Elisabeth – A Real Christmas Baby

On Christmas Eve 24 December 1837 at 10.43pm the fourth child of Maximilian Joseph, Duke in Bavaria and Princess Ludovika of Bavaria was born in München, Germany. The little girl was christened Elisabeth Amalie Eugenie, but was known by her family by the nickname of Sisi.

Copryight: Dorotheum, Vienna.

In August 1853 Elisabeth became engaged to her full cousin Emperor Franz Joseph of Austria. At Christmas 1853, when Franz Joseph came to München to celebrate with her family, Elisabeth gave her fiancé a wondeful portrait of herself on horseback near the Starnberger See. Elisabeth, the landscape and Possenhofen Castle were painted by Carl Theodor von Piloty and the horse by Franz Adam. For more than 60 years this portrait was hanging at the bedroom of Franz Joseph in the Hofburg. Nowadays the one shown there is a copy. After the death of Franz Joseph it was inherited by the youngest daughter of the couple, Marie-Valerie, and thereafter it was in the private possession of the family for many years. In April 2017 it was auctioned off in the Dorotheum in Vienna for 1,54 million Euros.

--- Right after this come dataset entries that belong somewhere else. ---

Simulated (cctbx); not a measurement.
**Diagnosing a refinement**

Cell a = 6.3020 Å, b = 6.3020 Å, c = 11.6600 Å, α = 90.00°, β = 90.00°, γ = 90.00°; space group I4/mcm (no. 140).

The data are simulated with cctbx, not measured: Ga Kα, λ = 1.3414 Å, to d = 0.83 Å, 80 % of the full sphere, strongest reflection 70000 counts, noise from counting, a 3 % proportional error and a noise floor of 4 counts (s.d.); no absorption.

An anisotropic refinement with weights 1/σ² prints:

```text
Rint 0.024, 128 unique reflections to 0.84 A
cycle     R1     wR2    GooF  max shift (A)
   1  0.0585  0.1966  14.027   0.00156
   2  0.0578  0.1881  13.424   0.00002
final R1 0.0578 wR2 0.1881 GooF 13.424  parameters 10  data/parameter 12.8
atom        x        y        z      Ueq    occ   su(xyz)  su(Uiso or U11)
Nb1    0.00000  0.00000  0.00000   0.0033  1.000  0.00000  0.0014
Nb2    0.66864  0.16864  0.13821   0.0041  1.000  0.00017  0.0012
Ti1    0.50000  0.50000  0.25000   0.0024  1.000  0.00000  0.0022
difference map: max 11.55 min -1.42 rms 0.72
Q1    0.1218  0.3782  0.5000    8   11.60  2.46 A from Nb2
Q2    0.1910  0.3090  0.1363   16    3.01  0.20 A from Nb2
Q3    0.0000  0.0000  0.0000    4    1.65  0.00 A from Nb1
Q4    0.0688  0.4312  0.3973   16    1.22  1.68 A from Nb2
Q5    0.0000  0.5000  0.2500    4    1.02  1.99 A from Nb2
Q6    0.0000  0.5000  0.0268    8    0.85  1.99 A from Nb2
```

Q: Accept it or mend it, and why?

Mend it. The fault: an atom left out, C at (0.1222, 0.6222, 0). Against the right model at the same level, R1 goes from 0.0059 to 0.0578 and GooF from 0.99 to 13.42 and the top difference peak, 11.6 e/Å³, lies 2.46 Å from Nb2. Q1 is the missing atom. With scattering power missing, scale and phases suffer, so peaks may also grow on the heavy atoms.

On Christmas Eve the imperial family celebrated a double feast, as Elisabeth had her birthday. At Christmas there were always two Christmas trees. The smaller one was for the children and was decorated by Elisabeth herself. She bought gifts for Franz Joseph, her children and members of the court herself. Later on there was even a third tree, with underneath gifts for the unfortunate, on request of the young Archduchess Marie Valerie, the youngest child, as is written in the book “The Reluctant Empress: A Biography of Empress Elisabeth of Austria” by Brigitte Hamann.

Marie Valerie herself in her diaries however mentions the tense atmosphere surrounding the Christmas celebrations with her family, surrounded by court dignitaries and servants. In her diaries she describes her first Christmas as a married woman – she had become engaged to Archduke Franz Salvator of Austria-Tuscany the previous Christmas Eve – as:

“- The joyful commonality with the servants made Christmas Eve the happiest I have ever experienced. What a contrast to the Christmas tree festivity in the imperial palace, where everything was so stiff and embarrassing!”

Still in several European countries tv-channels around Christmas like to show the three films Sissi (1955), Sissi- die junge Kaiserin (1956) and Sissi – Schicksaljahre einer Kaiserin (1957), in which actress Romy Schneider stars as the young Empress.